Search code examples
pythonamazon-web-servicesamazon-dynamodbaws-glue

AWS: writing from Pandas dataframe to DynamoDB


I have an AWS Glue job witten in Python. In it is a large Pandas dataframe - the data contained therein needs to be written to DynamoDB.

I am currently using Glue's "write_dynamic_frame" functionality to achieve this because it copes with issues such as the raising of "500 SlowDown" errors which can sometimes occur when writing large amounts of data in a small period of time.

It is working but the actual writing of data to the database is rather slow (over 2 minutes to write 1,000 records).

My process currently looks like this:

my_df = {populate Pandas dataframe...}
table_name = "my_dynamodb_table_name"

# Pandas -> Spark -> DynamicFrame
spark_df: DataFrame = spark.createDataFrame(my_df)
result_df: DynamicFrame = DynamicFrame.fromDF(spark_df, glue_context, "result_df")

num_partitions: int = result_df.toDF().rdd.getNumPartitions()

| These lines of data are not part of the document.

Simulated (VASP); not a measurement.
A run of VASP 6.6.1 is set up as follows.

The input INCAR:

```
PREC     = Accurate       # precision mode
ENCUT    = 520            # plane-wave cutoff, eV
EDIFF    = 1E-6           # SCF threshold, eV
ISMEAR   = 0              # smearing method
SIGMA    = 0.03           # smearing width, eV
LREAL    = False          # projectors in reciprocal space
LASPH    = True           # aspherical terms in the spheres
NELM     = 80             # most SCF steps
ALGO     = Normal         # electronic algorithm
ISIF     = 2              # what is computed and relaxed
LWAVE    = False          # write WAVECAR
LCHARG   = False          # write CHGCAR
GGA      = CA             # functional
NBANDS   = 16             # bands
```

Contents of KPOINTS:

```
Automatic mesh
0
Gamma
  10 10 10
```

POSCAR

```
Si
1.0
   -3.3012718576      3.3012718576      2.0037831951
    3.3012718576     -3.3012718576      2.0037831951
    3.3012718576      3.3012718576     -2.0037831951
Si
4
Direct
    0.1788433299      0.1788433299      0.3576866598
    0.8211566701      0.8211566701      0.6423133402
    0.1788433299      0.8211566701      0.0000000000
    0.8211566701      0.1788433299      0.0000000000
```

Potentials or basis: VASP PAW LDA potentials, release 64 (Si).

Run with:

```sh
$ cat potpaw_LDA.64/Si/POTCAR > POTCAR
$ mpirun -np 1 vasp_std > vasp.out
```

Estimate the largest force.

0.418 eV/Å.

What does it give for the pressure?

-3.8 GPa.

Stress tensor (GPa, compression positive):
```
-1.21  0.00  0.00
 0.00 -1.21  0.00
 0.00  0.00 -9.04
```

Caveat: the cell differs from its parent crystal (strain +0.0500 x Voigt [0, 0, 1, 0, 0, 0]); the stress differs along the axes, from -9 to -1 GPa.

glue_context.write_dynamic_frame.from_options(
    frame=result_df,
    connection_type="dynamodb",
    connection_options={
        "dynamodb.output.tableName": table_name,
        "dynamodb.throughput.write.percent": "1.5",
        "dynamodb.output.retry": "30"
    }
)

Is there any kind of mechanism for the batch writing of data to DynamoDB? I have over a million records that I need to write.

Thanks for any assistance.


Solution

  • The issue, as hinted by @Parsifal, was to do with the write throughput of my DynamoDB table. Once this was changed to a more suitable value, data was ingested far more quickly.